The Yankees could have the best process in the MLB, and it simply wouldn't matter, because it hasn't led to a single World Series appearance since they won it all back in 2009. The MLB is a results based league, and Cashman doesn't appear to be picking up on that.

This is a big problem because the Yankees need to make sweeping changes in order to improve their results. But Cashman's comments on their process indicates that he's in no rush to do that this offseason. If that's the case, New York's roster may look quite similar to the one that just got blown out of the playoffs by a Houston team that has had their number in the postseason recently.

By ignoring those holes on the roster, Cashman is setting himself and the Yankees up for failure. Re-signing Judge is huge, yes, but beyond that there are issues. The rest of the lineup around Judge failed to produce for much of the season, the starting rotation needs another arm or two to balance things out, and the bullpen needs to have some order established after they fell apart during the second half of the season.

But since the process is good in Cashman's eyes, will the changes needed be made? It's mind-boggling that that is the question that could determine how the offseason plays out in New York. The results clearly aren't there, and to anyone with a mind for sports, that's enough to warrant big changes.

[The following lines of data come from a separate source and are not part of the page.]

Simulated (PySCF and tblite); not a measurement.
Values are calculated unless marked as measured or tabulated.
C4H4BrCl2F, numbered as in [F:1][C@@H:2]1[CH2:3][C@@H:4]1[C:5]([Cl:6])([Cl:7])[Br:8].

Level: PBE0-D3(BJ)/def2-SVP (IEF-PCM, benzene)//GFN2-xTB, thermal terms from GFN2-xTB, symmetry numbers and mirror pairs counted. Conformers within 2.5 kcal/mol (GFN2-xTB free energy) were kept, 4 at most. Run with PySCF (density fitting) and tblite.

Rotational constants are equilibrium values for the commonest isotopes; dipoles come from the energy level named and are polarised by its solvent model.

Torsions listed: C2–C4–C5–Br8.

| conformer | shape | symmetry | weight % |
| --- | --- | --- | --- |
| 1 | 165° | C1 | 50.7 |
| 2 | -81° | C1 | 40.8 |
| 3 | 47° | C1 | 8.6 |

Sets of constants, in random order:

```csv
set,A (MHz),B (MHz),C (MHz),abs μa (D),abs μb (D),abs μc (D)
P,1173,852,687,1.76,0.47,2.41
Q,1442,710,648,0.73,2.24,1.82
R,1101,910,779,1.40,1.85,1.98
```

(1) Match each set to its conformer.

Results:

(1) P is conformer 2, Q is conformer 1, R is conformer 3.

The Yankees and Cashman simply don't appear to understand this simple concept anymore, and it's slowly destroying the franchise. If you are Judge, you have to wonder whether Cashman is committed to building a winner in New York right now, because these comments certainly aren't encouraging.

Until changes are made, the Yankees will be stuck in the same spot that they have been in for over a decade now, and based on Brian Cashman's comments, it doesn't sound like the team is in a rush to make those changes this offseason.